December 15, 2018 – It becomes quickly obvious that this movie about Richard Bruce Cheney, the former vice president of the United States of America, is constructed a lot like “The Big Short” (2015). It is sort of a cross between a documentary, a historical drama and an experimental film.
Writer-Director Adam McKay wrote and directed both “Vice” and “The Big Short,” and both films feature some of the same actors, notably Christian Bale (who plays Cheney) and Steve Carell (who plays former Secretary of Defense Donald Rumsfeld, Cheney's mentor).
The movie opens with Cheney in Casper, Wyoming (he was born and raised in Nebraska before the family moved to Wyoming). He is portrayed as a drunken, brawling loser, who is given an ultimatum by his wife, Lynne (played brilliantly by Amy Adams of “Nocturnal Animals”). Lynne tells Dick to either straighten up or she is leaving, referring to her own mother's unhappy marriage.
Next, we see a straightened up Dick Cheney in Washington D.C. where he latches on to Illinois Representative Donald Rumsfeld, a man described in the film as wielding power like a switchblade, rather than an axe (handy visual reference here). Both men rise to power in the Nixon administration and fall from power when Jimmy Carter becomes president. In political power games, Cheney has found his true calling. He then uses his connections to morph into a corporate titan, heading up the oilfield Halliburton company. That company continued to reap political rewards from Cheney years later, according to the movie.

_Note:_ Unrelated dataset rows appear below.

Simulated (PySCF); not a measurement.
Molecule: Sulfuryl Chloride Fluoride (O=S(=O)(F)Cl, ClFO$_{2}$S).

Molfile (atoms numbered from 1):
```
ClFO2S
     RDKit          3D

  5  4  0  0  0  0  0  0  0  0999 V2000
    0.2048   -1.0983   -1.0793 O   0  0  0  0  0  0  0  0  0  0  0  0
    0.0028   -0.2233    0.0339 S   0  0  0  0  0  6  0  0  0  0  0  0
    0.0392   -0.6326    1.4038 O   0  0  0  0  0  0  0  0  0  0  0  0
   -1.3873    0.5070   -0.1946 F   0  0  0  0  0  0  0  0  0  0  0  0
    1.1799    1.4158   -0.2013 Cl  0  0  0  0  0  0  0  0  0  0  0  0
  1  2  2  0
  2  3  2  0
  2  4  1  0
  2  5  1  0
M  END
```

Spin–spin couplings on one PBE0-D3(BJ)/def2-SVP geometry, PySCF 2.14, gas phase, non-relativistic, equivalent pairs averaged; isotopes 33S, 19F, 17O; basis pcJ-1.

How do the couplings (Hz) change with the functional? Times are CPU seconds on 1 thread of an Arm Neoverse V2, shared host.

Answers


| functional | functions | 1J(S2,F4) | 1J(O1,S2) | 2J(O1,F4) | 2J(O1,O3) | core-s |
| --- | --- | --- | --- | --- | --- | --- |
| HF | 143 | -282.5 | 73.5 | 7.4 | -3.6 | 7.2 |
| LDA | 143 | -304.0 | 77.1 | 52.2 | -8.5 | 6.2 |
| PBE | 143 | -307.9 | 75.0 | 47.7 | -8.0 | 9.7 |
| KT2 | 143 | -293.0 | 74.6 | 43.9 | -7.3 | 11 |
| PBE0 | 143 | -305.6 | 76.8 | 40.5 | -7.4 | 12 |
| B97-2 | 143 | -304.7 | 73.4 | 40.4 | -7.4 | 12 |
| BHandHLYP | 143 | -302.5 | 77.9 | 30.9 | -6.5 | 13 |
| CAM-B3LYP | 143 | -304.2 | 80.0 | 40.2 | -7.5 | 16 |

Here, the film makes an abrupt change, depicting the happy home life of the Cheneys, with a sort of fake ending, one of those aforementioned experimental film techniques. Then there is the frequent use of a visual fishing metaphor to show how Cheney seemed to lure George W. Bush into naming him as a Vice Presidential candidate with the promise of unprecedented powers to come. Yet another experimental scene comes with Shakespeare-like dialog, as Dick and Lynne in bed ponder to run, or not to run, for Vice President. Cheney ends up as the most powerful Vice President in history after Bush is elected by either 537 votes or one vote, depending on how you count it (one of those crucial votes to halt the Florida recount on the Supreme Court came from an old acquaintance, Antonin Scalia).
Here, we get into the meat of the Cheney story as he appoints his friends, like Rumsfeld, to high places of power in the government and he works to enhance the concentration of power in the White House using a legal theory (which he first heard from Antonin Scalia) called the Unitary Executive theory. This theory is used to help start the war in Iraq, and to justify torture and use of sites like Guantonamo Bay and dark CIA sites in the so-called “war on terror.” The same theory is now used to argue that President Donald Trump cannot be tried on a felony charge.
Cheney's role in starting the Iraq war is maximized in this movie, with the most venal of motivations, the use of war to enhance the Bush Administration's approval rating with voters. Cheney persuades Bush to order Secretary of State Colin Powell to give a speech to the United Nations justifying the war, backed by dubious data.
Another experimental aspect of the film is an interlude with a focus group talking about the film itself, debating whether it is liberal-leaning or not. Then there is the cameo by Alfred Molina, playing a waiter offering up dubious Unitary Executive dishes like “enhanced interrogation” to Cheney and his friends. This is a movie filled with such gimmicks, such as the use of a character, Kurt, played by Jesse Plemons, who, like Schrödinger's cat, is both alive and dead at the same time at various points in this movie. He is the movie's main narrator.
So is it liberal leaning? I'd say yes, mainly because it chooses to include the notorious Valerie Plame episode (subject of the one-sided movie “Fair Game” in 2010). The Valerie Plame episode has been so badly twisted and abused by both liberals and conservatives it has become a caricature of itself (see the fact check here, at factcheck.org.
Admittedly, this movie is put together very cleverly, but the fact that it is so unconventional, and it revels in that, tends to work against its own attempts to create a compelling narrative. This is a self-reverential, self-aware and self-congratulatory movie that seems to be having a lot of fun skewering Dick Cheney, but, so what? It is more like a forced march through a series of political deeds, and misdeeds than it is a compelling story of a man's life. The movie also tends to gloss over the deadly costs of the bad decisions made by this administration.
The film is powered by the great performance by Amy Adams as Lynne Cheney, who comes across as a kind of Lady Macbeth character. Christian Bale transforms himself into this boozy, overweight character very convincingly, with the aid of very convincing makeup to enhance his character's bald, middle aged look. He even manages to talk out of the side of his mouth, like Cheney does.
Yet, this isn't quite the Cheney I remember from our one-on-one talks we had when I was a young newspaper reporter in Wyoming. The real Cheney seemed sharper, smarter and more personable. Bale's Cheney is a low energy character, serious, sombre, ponderous, and really kind of dull. There is no spark in him. The Rumsfeld character is more alive.
The acting is very good in this movie, including fine performances from Carell, Sam Rockwell as George W. Bush and Tyler Perry as Colin Powell. LisaGay Hamilton is a dead ringer for Condoleezza Rice. The casting, by Francine Maisler (“Widows” and “First Man”) is spot on. This movie rates a B.